WIZARD OF ODDS
Long shot Rob out to repeat history
BACK in February, Rob Cross was priced at a massive 125-1 to win the William Hill World Darts Championship
Turn back time to January 1990 and a man by the name of Phil Taylor was priced at 125-1 to win the BDO World Darts Championship. Tonight the pair will go head-to-head for the first time on the stage of the Alexandra Palace in a final, on the first day of 2018, which will remain one of the ® sports stories of the year. We all know what happened in 1990 – Taylor beat his mentor Eric Bristow 6-1 in the final.
And something else also happened in that year. Eight months after Taylor lifted the trophy, Cross was born, on September 21.
Taylor won on his world championship debut, so could history be about to repeat itself for the modern day 125-1 man?
Cross said: “I never expected this rise. I am just a normal working boy.”
Incredibly, not until November’s Grand Slam in Wolverhampton had Cross even met Taylor.
He said: “I got a photo with him. It sounds sad now, doesn’t it? He did say to me, ‘You and me in the final in the Worlds’.
Inspiration
“I have watched Phil since being a young boy of around 12, when I fell in love with the game. He is an inspiration.”
But Cross is not here by luck. He reached the quarter-final of the Grand Slam, he was runner-up in the European Championship and made the Players Championship semi-finals.
He has become the new star of world darts. A former electrician, he joined the professional PDC tour on February 1.
Cross has progressed through the ranks so quickly that he started the championships at Ally Pally as world No.20 and his odds, days before the event, had dropped to 14-1.
And in the early hours of yesterday, with a dart soaring magnificently into double eight, Cross beat the defending champion and world No.1 Michael van Gerwen 6-5 in a sudden death shoot-out after an extraordinary semi-final.
“Friends locally put money on at 125-1 and one guy got 250-1,” said Cross “He is sitting on a pretty portion. Knowing him, he would have put on quite a bit. I believe in my own ability. I feel I can be better than what I am.
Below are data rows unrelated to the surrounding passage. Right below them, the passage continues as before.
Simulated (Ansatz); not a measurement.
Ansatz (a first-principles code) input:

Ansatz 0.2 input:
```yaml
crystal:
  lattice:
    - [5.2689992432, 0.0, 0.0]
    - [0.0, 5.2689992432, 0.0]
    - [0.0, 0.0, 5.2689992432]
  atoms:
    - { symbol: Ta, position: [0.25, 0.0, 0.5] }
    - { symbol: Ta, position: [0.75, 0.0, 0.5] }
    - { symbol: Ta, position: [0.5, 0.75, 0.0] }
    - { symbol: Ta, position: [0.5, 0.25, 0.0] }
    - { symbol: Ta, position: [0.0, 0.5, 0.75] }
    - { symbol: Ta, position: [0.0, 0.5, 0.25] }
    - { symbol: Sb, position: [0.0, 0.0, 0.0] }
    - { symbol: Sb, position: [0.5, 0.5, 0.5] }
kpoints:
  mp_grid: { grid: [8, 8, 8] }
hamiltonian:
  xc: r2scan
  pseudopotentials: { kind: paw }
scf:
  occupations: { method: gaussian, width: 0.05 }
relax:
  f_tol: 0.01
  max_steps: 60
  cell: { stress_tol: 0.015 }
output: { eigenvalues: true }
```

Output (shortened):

“I have always been able to throw darts but since having three kids and the responsibility, I know what it is like to graft for money. It changes you as a person. “Hopefully when I finish darts I can give my family a better life. I never play for money but the more you can bring in for them... I am not here for the fame.” It truly is the hottest ticket in sport, because as the The Power by Snap! booms out, it will be the last time as a professional that 16-time world champion Taylor, 57, will make his way to the stage.